These cemeteries came into vogue several years ago. They seemed to make sense. Everything was nice and even and Romanesque and easy to mow. Then I visited an old-fashioned, cluttered cemetery over Memorial Day weekend, and something snapped inside me.
This was the old kind of cemetery where there are a million different tombstones. No ugly, forbidding signs said: No artificial flowers allowed! There was no list of rules at the entrance telling all the things you couldn’t do. In fact, at this cemetery, you could do whatever you wanted. People had planted every kind of flower there, and marvelous trees of every description. Graves were adorned with shrubs.
The place was busy, owing to the holiday of course. But here were people expending tender loving care upon the final place for those they loved, instead of being forbidden to touch a thing.
As we visited, I became touched with the idea that graveyards are very much for the living. To visit a gravesite and to plant a rose bush, or trim a hedge or put in perennials – these things are purgative and helpful for those who so dearly miss the ones they have lost. These activities help the living spend time with the dead in a way somehow deeper than just putting down a bouquet.
I’ll not soon forget seeing one heavy-set man in his T-shirt as he stepped back from his gardening at the grave of his loved one. He had just stepped back and looked, his hands out from his sides and covered with dirt, like all people do when they have just planted something. The look on his face, however, went way beyond the flowers. His eyes were full of great love and great sorrow. He was an ordinary man, a simple man; but he was at a point of contact with all the meaning any life ever holds: the point at which one person loves another.
So give me one of those kinds of cemeteries, please, when I die – one construed for the benefit of the bereaved and not for the convenience of the caretakers.
Also, I’ve decided I don’t want the Dies Irae sung at my funeral. You remember that, don’t you? “O Day of Wrath, that dreadful day. The sins of man before the Maker lay – As David and the Sybil say.” I thought I wanted that, but now I’ve decided differently.
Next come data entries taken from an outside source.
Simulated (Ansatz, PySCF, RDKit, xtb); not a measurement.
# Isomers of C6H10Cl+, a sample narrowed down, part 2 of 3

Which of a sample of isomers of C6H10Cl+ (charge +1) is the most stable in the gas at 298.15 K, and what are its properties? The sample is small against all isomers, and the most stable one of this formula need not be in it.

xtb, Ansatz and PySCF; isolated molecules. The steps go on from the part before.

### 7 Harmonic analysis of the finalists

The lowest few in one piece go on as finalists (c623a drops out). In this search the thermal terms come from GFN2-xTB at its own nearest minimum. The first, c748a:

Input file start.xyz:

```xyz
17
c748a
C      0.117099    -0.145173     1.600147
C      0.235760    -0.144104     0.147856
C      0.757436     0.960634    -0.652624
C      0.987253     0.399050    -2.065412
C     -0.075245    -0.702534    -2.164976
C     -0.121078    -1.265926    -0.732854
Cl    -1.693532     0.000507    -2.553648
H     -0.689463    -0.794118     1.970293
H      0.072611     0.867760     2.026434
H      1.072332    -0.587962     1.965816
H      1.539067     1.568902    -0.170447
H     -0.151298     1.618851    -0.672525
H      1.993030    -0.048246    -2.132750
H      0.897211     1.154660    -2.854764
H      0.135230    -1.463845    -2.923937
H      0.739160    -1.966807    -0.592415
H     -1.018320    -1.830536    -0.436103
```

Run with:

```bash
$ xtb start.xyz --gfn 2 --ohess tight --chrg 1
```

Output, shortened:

I don’t want to offend anybody, but now I want a funeral procession headed up by a New Orleans street band playing a little Dixieland jazz. I just pray I’ve made enough black friends by then to join the procession and help my stiff white friends let go a little and dance. Nothing puts me in a happier frame of mind than Dixieland, and I plan to be one happy dude the day I die.
What more glorious, happy, joyous, exciting thing could ever happen to a person than to go be with Jesus? –T.R.